I'd describe it as an observation of high-school geometry (the relationship between length and area), coupled with the assumption that new process nodes appear in linear time.

One of the first things a physics student learns is that you can model any physical phenomena with a linear equation -- if you consider a small enough time period. Moore's first version of his law stated a doubling would occur every 12 months -- the speed in which full process nodes were being adopted. Today, we get a half-node every two years, and the process continues to slow.
 
This is interesting, just like Apple laptop ditching Intel chips

Either Intel is lagging for revenue or cost/efficiency didnt meet up
 
Yes, just another Google self promotion advertisement - "look how smart we are". A look at history shows the truth. The "law of diminishing returns" has been known by engineers since at least , in Western Civilization, from the days of Leonardo d V. If you are interested it is a consequence of the universal "Law of Entropy": which as we say universal. The law of diminishing returns show that Moores law was, and would be, a short term law I.e. it would be correct for a short period of time and then it would be incorrect. So to say that it took Pathan/Google to figure is out is a lie. From the beginning days of digital computing (early 1900's) it was understood by engineers that in order to design productive computer hardware (the tool) that the use of the hardware needed to first be determined (as are all useful tools created by humans). This is where the Law of Choice came about - "choose your software before your hardware" in the design of computer environments - the tool. Once the actuality of general purpose software came about (best example is MSDOS and MS BASIC) computer hardware needed to be designed both for specific purposes (specific applications) and for general purposes (general application not defined at the point of choice of hardware). The type of cpu (and its hardware configuration) were then broken into 2 categories, one called CISC and one called RISC. AISC is just Google name for their RISC CPU. All CPU's started out as RISC's until the desire for CISCs came about.
Nothing new here at all: so this press release is totally "fake news". So either Pathan (and his other engineers) are taking credit for something they did not invent or they are just bad engineers that should not be employed by any competent company. Which is it Pathan/Google. Lying or just dumb. Techspot: if you want to talk about technology you need to study at least some of its history to tell whether you are publishing "fake news".

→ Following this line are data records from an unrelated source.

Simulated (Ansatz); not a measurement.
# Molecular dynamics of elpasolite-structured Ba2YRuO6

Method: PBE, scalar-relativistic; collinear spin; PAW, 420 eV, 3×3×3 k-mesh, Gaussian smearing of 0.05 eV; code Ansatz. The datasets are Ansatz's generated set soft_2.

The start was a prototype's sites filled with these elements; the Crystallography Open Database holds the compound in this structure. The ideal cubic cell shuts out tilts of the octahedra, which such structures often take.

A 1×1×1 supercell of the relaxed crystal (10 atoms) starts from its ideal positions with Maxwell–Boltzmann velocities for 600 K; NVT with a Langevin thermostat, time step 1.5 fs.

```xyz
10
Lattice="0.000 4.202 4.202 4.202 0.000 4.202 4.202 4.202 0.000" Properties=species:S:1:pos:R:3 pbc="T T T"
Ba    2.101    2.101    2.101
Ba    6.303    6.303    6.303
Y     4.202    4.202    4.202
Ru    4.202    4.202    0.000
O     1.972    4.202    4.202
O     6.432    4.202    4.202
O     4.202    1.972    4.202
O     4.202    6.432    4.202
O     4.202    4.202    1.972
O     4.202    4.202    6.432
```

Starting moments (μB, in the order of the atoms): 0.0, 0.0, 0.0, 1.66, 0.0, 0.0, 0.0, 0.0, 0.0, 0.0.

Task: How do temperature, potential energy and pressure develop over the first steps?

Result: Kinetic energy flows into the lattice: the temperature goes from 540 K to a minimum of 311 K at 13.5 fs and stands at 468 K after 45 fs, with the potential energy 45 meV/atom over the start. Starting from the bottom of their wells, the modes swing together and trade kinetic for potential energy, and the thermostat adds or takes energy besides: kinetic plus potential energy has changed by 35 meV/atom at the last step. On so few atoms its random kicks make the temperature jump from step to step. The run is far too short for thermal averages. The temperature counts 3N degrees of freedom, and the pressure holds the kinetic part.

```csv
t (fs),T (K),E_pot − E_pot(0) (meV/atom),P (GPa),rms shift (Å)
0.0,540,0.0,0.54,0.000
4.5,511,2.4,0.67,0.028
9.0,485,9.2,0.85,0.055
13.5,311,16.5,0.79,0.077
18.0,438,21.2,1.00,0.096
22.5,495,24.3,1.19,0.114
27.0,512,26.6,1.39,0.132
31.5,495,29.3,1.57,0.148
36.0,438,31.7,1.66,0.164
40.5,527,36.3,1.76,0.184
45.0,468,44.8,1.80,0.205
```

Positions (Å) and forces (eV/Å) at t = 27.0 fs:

If you're going to claim "fake news", at least get your facts right.

ASIC stands for Application Specific Integrated Circuit, I.e. specialized hardware that is designed for a specific purpose in mind, in this case transcoding. Has nothing to do with RISC/CISC at all.
 
MSAs (Multifunction Support ASICs (Application-Specific Integrated Circuits)) have been in use for at least 3 decades in certain military hardware. They aren't a new thing, just an unknown one, to most people.
 
Yes, just another Google self promotion advertisement - "look how smart we are". A look at history shows the truth. The "law of diminishing returns" has been known by engineers since at least , in Western Civilization, from the days of Leonardo d V. If you are interested it is a consequence of the universal "Law of Entropy": which as we say universal. The law of diminishing returns show that Moores law was, and would be, a short term law I.e. it would be correct for a short period of time and then it would be incorrect. So to say that it took Pathan/Google to figure is out is a lie. From the beginning days of digital computing (early 1900's) it was understood by engineers that in order to design productive computer hardware (the tool) that the use of the hardware needed to first be determined (as are all useful tools created by humans). This is where the Law of Choice came about - "choose your software before your hardware" in the design of computer environments - the tool. Once the actuality of general purpose software came about (best example is MSDOS and MS BASIC) computer hardware needed to be designed both for specific purposes (specific applications) and for general purposes (general application not defined at the point of choice of hardware). The type of cpu (and its hardware configuration) were then broken into 2 categories, one called CISC and one called RISC. AISC is just Google name for their RISC CPU. All CPU's started out as RISC's until the desire for CISCs came about.
Nothing new here at all: so this press release is totally "fake news". So either Pathan (and his other engineers) are taking credit for something they did not invent or they are just bad engineers that should not be employed by any competent company. Which is it Pathan/Google. Lying or just dumb. Techspot: if you want to talk about technology you need to study at least some of its history to tell whether you are publishing "fake news".

I am sorry, but you obviously lack the basic knowledge of the topic.
Please get at least terminology right and some history of RISC and CISC CPU's and what is actually an ASIC:
https://en.m.wikipedia.org/wiki/Application-specific_integrated_circuit
 
Now, what if the ASIC is superscalar? Then we get Application Specific Superscalar Integrated Circuit or in short ASSIC.